Washington HB 2040: Tied-House Laws & Trade Regulations
On May 15, 2009, HB 2040 was signed into law. The law ends Washington's prohibition on vertical integration among the three tiers of wine and beer distribution and creates some modest exceptions to trade regulation prohibitions. Some of these exceptions were required to conform Washington law to the 9th Circuit's 2008 Costco v. Hoen decision. However, many onerous trade regulation restrictions remain in place. Most notable is the ban on quantity discounts to retailers.
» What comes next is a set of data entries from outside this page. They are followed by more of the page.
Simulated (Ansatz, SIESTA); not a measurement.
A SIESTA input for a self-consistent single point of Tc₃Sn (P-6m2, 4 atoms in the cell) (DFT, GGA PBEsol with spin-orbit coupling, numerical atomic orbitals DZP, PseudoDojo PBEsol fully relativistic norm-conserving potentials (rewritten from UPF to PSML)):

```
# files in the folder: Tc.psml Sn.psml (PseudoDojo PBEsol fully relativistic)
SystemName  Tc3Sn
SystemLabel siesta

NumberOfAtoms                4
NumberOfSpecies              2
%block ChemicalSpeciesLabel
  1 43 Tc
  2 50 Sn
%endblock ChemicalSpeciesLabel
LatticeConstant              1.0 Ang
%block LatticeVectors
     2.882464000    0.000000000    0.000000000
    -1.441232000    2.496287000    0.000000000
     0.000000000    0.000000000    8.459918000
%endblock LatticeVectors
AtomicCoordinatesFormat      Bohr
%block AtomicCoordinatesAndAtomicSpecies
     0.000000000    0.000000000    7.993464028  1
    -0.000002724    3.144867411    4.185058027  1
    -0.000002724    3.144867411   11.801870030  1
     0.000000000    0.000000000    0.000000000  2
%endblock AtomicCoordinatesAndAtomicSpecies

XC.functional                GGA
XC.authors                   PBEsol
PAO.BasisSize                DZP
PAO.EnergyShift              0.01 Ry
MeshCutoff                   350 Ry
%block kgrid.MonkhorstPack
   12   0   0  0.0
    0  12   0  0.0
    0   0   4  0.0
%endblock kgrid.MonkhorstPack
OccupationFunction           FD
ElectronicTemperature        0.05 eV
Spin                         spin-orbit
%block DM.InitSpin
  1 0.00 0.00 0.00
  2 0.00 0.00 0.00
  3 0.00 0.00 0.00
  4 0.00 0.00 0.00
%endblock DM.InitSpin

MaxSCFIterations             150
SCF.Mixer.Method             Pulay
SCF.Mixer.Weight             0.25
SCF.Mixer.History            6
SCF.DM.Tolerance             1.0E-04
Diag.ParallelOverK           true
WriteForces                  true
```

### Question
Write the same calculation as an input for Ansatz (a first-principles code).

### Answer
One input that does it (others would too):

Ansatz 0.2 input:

Key Provisions of HB 2040:
Vertical Integration Allowed
HB 2040 allows certain relationships and financial interests between the manufacture and distributor tiers of the liquor industry and the retailer tier. In a 360, Washington legislature now allows vertical integration - so long as you create different business entities to hold the different licenses.
It now is lawful for an industry member to have a direct or indirect financial interest in a retailer unless the interest has or will result in undue influence over the retailer's purchasing decisions and/or over the industry member's marketing or sales decisions or has or will result in an adverse impact on public health and safety. Any financial interest allowed as of the effective date of the act is presumed lawful. The bill contains an enforcement mechanism. Any person may file a complaint with the Liquor Control Board asserting a relationship results in undue influence or an adverse impact on public health or safety. The Board may investigate and issue an administrative violation notice.
Ban on Moneys' Worth
Washington historically had a strict prohibition on a supplier from providing things of value to a retailer. It is couched in terms of banning a supplier from providing "moneys' worth" to a retailer. HB 2040 further clarifies what is meant by "moneys' worth." The definition includes: no tie in sales; no obligation by a retailer to purchase a specific quantity of goods (e.g. no quantity discounts based on purchase of 100 cases of wine or beer); and no commitment by an industry member not to terminate a relationship with another party with respect to sales and purchases of a particular product. One open question is whether the latter prohibition impacts performance criteria in distribution contracts.
The exceptions to the moneys' worth prohibition are retained with minor changes, including retailer advertising specialties. It is notable the exception for retailer advertising specialties specifically prohibits an industry member from providing these trinkets to consumers.
The exceptions include:
- Shelf and category management.
- Personal services such as education or tasting activities and industry members may participate and pour samples, hold bottle signing events and provide other educational experiences at certain licensed premises.
- Retailer advertising specialties may be provided if of nominal value and branded with the industry member's imprinted advertising matter. The items may include trays, lighters, blotters, postcards, corkscrews, glasses, mugs, napkins, matches, shirts hats, visors or similar items. The items may not bear the name of the retailers and may not be provided for distribution to consumers. There is no dollar value limit per brand or per retailer -- only the caution that the items are of "nominal value".
- All industry members jointly may produce brochures and advertise to benefit and promote tourism in Washington state.
- Industry members may post retailer listings on their websites and direct links to retailer websites.
The new law confirms the existing right of industry members to sponsor or advertise at sports entertainment facilities.
Finally with respect to pricing, post and hold rules are eliminated. And, industry members are prohibited from discrimination. In other words, they must make any deal or treat available to all buyers on equal terms. There is a ban on sales below cost but the mandatory ten percent markup has been eliminated. The ban on quantity discounts survives.
The law requires industry members to keep records of the above practices for three years. In addition, provisions require out-of-state wineries (certificate holders) as well as other industry members to keep records of their contracts with wholesalers and all advertising trade allowance and incentive programs as well as all commission bonuses or gifts.
Governor Gregoire's signature on HB 2040 could end the saga of Costco v. Hoen. This may prove to be a victory for retailers that desire to vertically integrate wholesale and retail businesses. The retailers will need to jump through hoops and make some accommodation to accomplish these goals but the elimination on the ban of vertical integration makes self distribution possible with the caveat that any retailer owned or controlled wholesaler must service other retailers without discrimination.